In the Event of an All-Out Conflict in Syria who stands to Gain?
August 8, 2012
Is the Syrian civil war going to spiral into an all-out conflict? If the West decides to become involved beyond offering tertiary support as it is doing now, and if war envelopes Syria with the government on one side and Western backed rebels on the other, who will fill the vacuum? If the Assad government falls, will radical Islamists take centre-stage thereby worsening Syria’s predicament and forestalling democracy? Will the United States use the insuing vacuum to pressure the Iranians even further into making concessions on the nuclear program? What is unclear is how far the West is prepared to go to insure Assad’s downfall.

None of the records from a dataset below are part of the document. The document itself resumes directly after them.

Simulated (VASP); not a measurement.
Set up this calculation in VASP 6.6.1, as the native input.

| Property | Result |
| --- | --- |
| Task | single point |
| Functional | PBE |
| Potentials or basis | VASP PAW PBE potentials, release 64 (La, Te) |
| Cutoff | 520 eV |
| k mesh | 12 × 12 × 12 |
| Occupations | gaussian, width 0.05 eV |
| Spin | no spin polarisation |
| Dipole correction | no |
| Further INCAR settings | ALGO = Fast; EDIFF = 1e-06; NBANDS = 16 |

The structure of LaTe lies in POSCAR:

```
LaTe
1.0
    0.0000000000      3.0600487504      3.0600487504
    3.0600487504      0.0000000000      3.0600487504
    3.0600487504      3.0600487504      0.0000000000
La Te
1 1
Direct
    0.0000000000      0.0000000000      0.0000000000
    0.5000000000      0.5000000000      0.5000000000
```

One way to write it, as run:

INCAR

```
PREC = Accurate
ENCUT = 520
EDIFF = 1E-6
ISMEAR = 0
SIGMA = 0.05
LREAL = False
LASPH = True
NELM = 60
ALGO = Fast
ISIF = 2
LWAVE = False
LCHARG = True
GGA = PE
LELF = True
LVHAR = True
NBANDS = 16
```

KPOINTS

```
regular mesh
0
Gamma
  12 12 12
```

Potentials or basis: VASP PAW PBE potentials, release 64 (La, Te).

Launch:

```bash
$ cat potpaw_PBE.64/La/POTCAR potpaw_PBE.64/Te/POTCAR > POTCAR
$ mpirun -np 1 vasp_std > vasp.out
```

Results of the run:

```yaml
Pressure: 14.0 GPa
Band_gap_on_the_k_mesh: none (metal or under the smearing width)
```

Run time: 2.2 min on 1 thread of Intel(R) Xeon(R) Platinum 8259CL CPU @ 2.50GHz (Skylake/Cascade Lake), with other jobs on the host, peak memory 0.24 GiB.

Many within the rebel movement are increasingly frustrated by what they see as a lack of resolve by the United States other than offering more than just words of encouragement. While the United States eventually pushed for and was successful in having a no-fly zone over Libya implemented months after that conflict started, the United States has been noticeably absent in the Syrian conflict. A spokesman with a Free Syrian Army battalion told the Washington Post, “America will pay a price for this,” Yasser Abu Ali said.
“America is going to lose the friendship of Syrians, and no one will trust them anymore. Already we don’t trust them at all.”
Assad’s repeated failures to implement promised reforms and resorting to repression, including gross human rights abuses have aggravated an already volatile situation. The daily massacres by both the rebels and Assad’s forces pose a challenge to our collective conscience. How can one remain silent in the face of such events?
It has compelled the United States and its allies to offer non-lethal aid to the rebels, and the West’s regional allies in the Middle East have offered financial as well as military aid to the Free Syrian Army, the largest and most significant rebel group operating in Syria. The Syrian rebels were obviously buoyed by the defection of Prime Minister Riyad al-Hijab.
However, while his defection was hailed by Western governments and by the rebels, the fact that the former prime minister is a Sunni Muslim reinforces the belief that Assad’s core group of supporters will remain by his side, because they are Alawites.
Assad erred in believing that he simply could ride out the storm and remain in power without a significant opposition movement gunning for his departure.
Is a Solution still Possible?
Is it too late to try for a political solution? Many would argue that Syria has reached a tipping point and is past a point of no return because the United Nations failed to broker a cease fire.
By announcing at the very beginning of the revolt that Assad had to go, this made the search for a political solution a nonstarter. Political divisions within the UN Security Council have made that institution irrelevant.
“At a time when we need – when the Syrian people desperately need action – there continues to be finger-pointing and name-calling in the security council,” Kofi Annan said when announcing his resignation as the UN special envoy.
Against this backdrop, what are the options facing President Assad? Either he steps down and seeks asylum elsewhere, which is unlikely or he continues his teneous hold onto power and unleashes his military to finish off the rebels. Until now, while his military has battled the rebels, he seemingly has been reluctant to confront the rebels with the brunt force of his military.
There is evidence that Assad is positioning a significant portion of his military on the outskirts of Aleppo in a bid to finally dislodge the rebels.
With the UN Charter stipulating that outside intervention is a non-starter unless there is unanimity on the Security Council, the rebels are essentially on their own unless an agreement can be reached within the Security Council.
If the Assad government falls what will a new governmnet look like? Its not at all clear. Even now the rebels are a conglomarate of different factions with Islamists making up a portion of the rebel movment including Al Qaeda elements.
The dilemma facing the West is that if they truly want Assad to fall they will have to become more involved to insure his downfall which would include funneling lethal weapons to them and possibly pursuing a Libyan style no-fly zone to give the rebels ample cover from Assad’s Russian made helicopter gunships.
Unlike Egypt where Morsi became Egypt’s president as the result of largely fair and free elections, the next Syrian government, post-Assad, will be the result of bloodshed and tears. It is clear that a new Syrian government will be sectarian but will it be of the variety that will be willing to cooperate with the West.